Kafka Streams error - Offset commit failed on part

2019-05-29 09:27发布

问题:

We use Kafka Streams for consuming, processing and producing messages, and on PROD env we faced with errors on multiple topics:

ERROR org.apache.kafka.clients.consumer.internals.ConsumerCoordinator - [Consumer clientId=app-xxx-StreamThread-3-consumer, groupId=app] 
Offset commit failed on partition xxx-1 at offset 13920: 
The request timed out.[]

These errors occur rarely for topics with small load, but for topics with high load (and spikes) errors occur dozens of times a day per topic. Topics have multiple partitions (e.g. 10). Seems this issue does not affect processing of data (despite performance), as after throwing exception (even could be multiple errors for the same offset), consumer later re-read message and successfully process it.

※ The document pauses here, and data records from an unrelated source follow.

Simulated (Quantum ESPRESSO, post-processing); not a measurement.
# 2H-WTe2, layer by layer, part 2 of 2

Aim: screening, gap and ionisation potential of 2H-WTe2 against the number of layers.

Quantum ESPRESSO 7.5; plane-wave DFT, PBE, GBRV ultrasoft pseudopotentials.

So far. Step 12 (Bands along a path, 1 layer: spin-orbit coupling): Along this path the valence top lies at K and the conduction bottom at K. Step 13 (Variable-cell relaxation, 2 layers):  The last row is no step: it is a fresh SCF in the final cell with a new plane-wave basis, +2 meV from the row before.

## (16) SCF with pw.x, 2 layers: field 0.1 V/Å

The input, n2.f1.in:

I see that this error message appeared in kafka-clients version 1.0.0 due to PR, but in previous kafka-clients versions for the same use case (Errors.REQUEST_TIMED_OUT on consumer) similar message (Offset commit for group {} failed: {}) was logged with debug level. as for me, it would be more logical to update log level to warning for such use case.

How to fix this issue? What could be the root cause? Maybe changing consumer properties or partition setup could help to get rid of such issue.

we use the following implementation for creating Kafka Streams:

StreamsBuilder builder = new StreamsBuilder();
KStream<String, String> stream = builder.<String, String>stream(topicName);
stream.foreach((key, value) -> processMessage(key, value));
Topology topology = builder.build();
StreamsConfig streamsConfig = new StreamsConfig(consumerSettings);
new KafkaStreams(streamsTopology, streamsConfig);

our Kafka consumer settings:

bootstrap.servers: xxx1:9092,xxx2:9092,...,xxx5:9092
application.id: app
state.dir: /tmp/kafka-streams/xxx
commit.interval.ms: 5000       # also I tried default value 30000
key.serde: org.apache.kafka.common.serialization.Serdes$StringSerde
value.serde: org.apache.kafka.common.serialization.Serdes$StringSerde
timestamp.extractor: org.apache.kafka.streams.processor.WallclockTimestampExtractor

kafka broker version: kafka_2.11-0.11.0.2. error occur on both versions of Kafka Streams: 1.0.1 and 1.1.0.

回答1:

Looks like you have issue with Kafka cluster and Kafka consumer is get timed out while trying to commit offsets. You can try to increase connection related configs for Kafka consumer

  1. request.timeout.ms (by default 305000ms)

The configuration controls the maximum amount of time the client will wait for the response of a request

  1. connections.max.idle.ms (by default 540000ms)

Close idle connections after the number of milliseconds specified by this config.